Getting To The Bottom Line On Revenue Generation
A Crash Course On Building Your Distribution Matrix

Projecting A Global Future

The days are over when the only distribution channels a company had to be concerned about were those that reached across the United States. This morning’s meeting was opened by Mario Morino, Chairman of the Morino Institute, who provided some highlights and lessons learned from his recent trip to the World Economic Forum in Davos, Switzerland.  The upshot? Global business is here, and it means a lot more than having a Web site or translating your software into French and Spanish.  Any entrepreneur who hopes, someday, to grow a large, sustainable business will operate in world markets, with a growing list of international competitors and significant cultural challenges. Markets and demographics are shifting dramatically, and the Internet is no longer just a playground for Americans. People and businesses in other countries have their own visions, objectives and demands, and won’t buy cultural blindness or the kind of provincial arrogance many technology entrepreneurs have displayed in recent years. There’s a world of opportunity expanding in which the currently estimated 40% of Internet usage by Americans will shrink, according to some projections, to less than 20% in the next five years. Seizing the growing global opportunity will require entrepreneurs to use the kind of thorough, quantitative analysis of distribution strategy discussed by John Burton, and performed by people who know and understand the wide variety within global markets.  As Morino said, “Fundamentals still rule the day. You can talk about intellectual property assets, but they’re not really assets until you find the advantage that translates them into sales and revenue and market share."

(Bethesda, MD -- February 22, 2001) In today’s tech business climate, the companies getting venture funding are the ones that can convincingly demonstrate where the profits are (or will be) coming from.  It doesn’t take an MBA to know that before you can show profit, you need revenues, and to get revenues you need distribution channels.  At this morning’s Coffee & DoughNets meeting, netpreneurs got a crash course in Sales and Distribution 101 from John Burton, a successful technology entrepreneur, marketing guru and now Managing Director of Updata Capital.

Burton told the crowd that most of his VC colleagues want entrepreneurs to explain their revenue potential, market dynamics, how they will capture customers and the distribution mix they plan to use.  It’s all part of a general “back-to-basics” theme that netpreneurs have been hearing about a lot lately.  Even if you’re not on the funding hunt, there’s nothing more important to success than planning and executing the right mix of channels.  After all, generating revenues is what makes it a business instead of a hobby.

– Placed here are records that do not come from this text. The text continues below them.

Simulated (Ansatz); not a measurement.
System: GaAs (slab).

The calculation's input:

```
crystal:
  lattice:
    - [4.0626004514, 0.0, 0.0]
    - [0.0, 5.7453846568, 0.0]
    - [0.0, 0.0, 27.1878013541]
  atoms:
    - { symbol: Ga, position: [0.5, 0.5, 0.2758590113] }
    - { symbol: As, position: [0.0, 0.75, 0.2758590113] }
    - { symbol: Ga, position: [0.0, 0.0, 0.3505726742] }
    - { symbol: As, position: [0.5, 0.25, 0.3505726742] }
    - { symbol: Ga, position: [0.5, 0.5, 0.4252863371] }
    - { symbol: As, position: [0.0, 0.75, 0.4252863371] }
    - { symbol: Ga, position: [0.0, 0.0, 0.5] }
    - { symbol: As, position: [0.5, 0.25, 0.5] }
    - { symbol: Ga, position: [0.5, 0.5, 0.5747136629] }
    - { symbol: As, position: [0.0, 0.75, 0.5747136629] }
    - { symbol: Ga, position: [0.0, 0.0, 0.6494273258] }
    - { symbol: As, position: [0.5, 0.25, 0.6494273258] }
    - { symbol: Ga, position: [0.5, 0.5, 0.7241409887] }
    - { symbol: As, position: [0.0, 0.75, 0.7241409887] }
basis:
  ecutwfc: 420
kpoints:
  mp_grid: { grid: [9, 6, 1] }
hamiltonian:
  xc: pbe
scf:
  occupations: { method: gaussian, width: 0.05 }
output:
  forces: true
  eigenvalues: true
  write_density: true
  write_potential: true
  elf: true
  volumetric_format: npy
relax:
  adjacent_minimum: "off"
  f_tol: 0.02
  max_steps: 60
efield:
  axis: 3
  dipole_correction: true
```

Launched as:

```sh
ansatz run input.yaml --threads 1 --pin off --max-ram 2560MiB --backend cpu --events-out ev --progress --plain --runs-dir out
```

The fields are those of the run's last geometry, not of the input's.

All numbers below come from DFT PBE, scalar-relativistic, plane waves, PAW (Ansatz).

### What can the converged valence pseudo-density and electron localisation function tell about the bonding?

“The companies that have been the most successful,” said Burton, “are not the ones that have made technological breakthroughs, they are the ones that made those breakthroughs coupled with unique marketing and distribution capabilities to promulgate their concepts and ideas.”

Building and executing upon a sound distribution strategy involves many factors, and the first, perhaps the most important, is understanding your market objectives.  For companies that make software and other products that means:  Who are your clients?  What are their budgets?  On what platforms will your product operate?  Do you have revenue breakdowns by partner, rep and channel?  Do you know SG&A as a percentage of revenue?  What about market share, contract size, channel turns and sell through?  Service companies should be able to describe who their new clients will be; the engagement size, length and control; average billing rates; gross margins; and utilization rate.  Only by first having a reasonable picture of these quantitative factors can you start planning a mix of distribution channels to achieve your goals.

And, when it comes to distribution, “mix” is the key word.  Burton provided an overview of the value and usefulness of channel alternatives, and stressed the importance of a balanced distribution matrix.  He said, “Every organization, regardless of what they sell, should have multiple paths and means over distribution.  It doesn’t have to be put together all at once, but, if you have only one means of sales, you have much too high a risk quotient to be able to sustain success and have the economic return that you need.”

The Matrix Of Distribution Channels

Direct               Highest cost; High value product; Long sales cycle;
High complexity; Secure customers long term

Resellers & Integrators     
High volumes; Training & incentives; Marketing & leads key; Great c
ompetition for attention; Channel conflict possible

Telesales         Good alternative or parallel to others; Lower cost; High  margin; More “contacts”

Distributors      Component sales; Little control; Little customer contact

Partners           Lead generators; Endorsement; Little control; More marketing than sales

Web-Based      Highly effective for cost management; Marketing cost could be high; Strong equalizer and disintermediator; Used in concert with other methods

Burton’s discussion included specific tips and examples on these and other topics, such as analyzing your client capture techniques, pre-selling for customer input, laying a distribution groundwork, the relative use and effectiveness of partnerships and more, all of which can be found in the session transcript.

At the highest level, however, it all comes down to knowing and understanding your market.  On one side that means understanding the business costs, economics and return.  Are you creating a market or servicing one?  Do you have people on your team who understand the specific market and how to best reach it?  But, most of all, it means understanding your clients.  Why do they need your product?  Is there a budget for it?  How will you build an ongoing relationship with them?  The need to understand your customers and their goals is becoming increasingly important in a world of technological change, diversity and globalization, a theme Burton picked up from Mario Morino’s opening presentation on his recent trip to the World Economic Forum in Davos, Switzerland (see sidebar).

And it is every bit as important to understand the “nots” of distribution strategy.  According to Burton, for example, “The Internet is not a market, it’s a channel.”  Misunderstanding that may have been one of the causes for some of the more quizzical startups during the dot.com craze.  Consider the Internet as one of the factors in your matrix for sales, marketing and customer support, not as an end point.  Similarly, said Burton, sales and distribution are not the same as marketing, though he added, “You cannot do sales and distribution without marketing.”  Finding the right mix for customer capture and retention at different stages of growth is what it’s all about for your company, and what VCs will expect to hear about more consistently, clearly, and with more realistic numbers.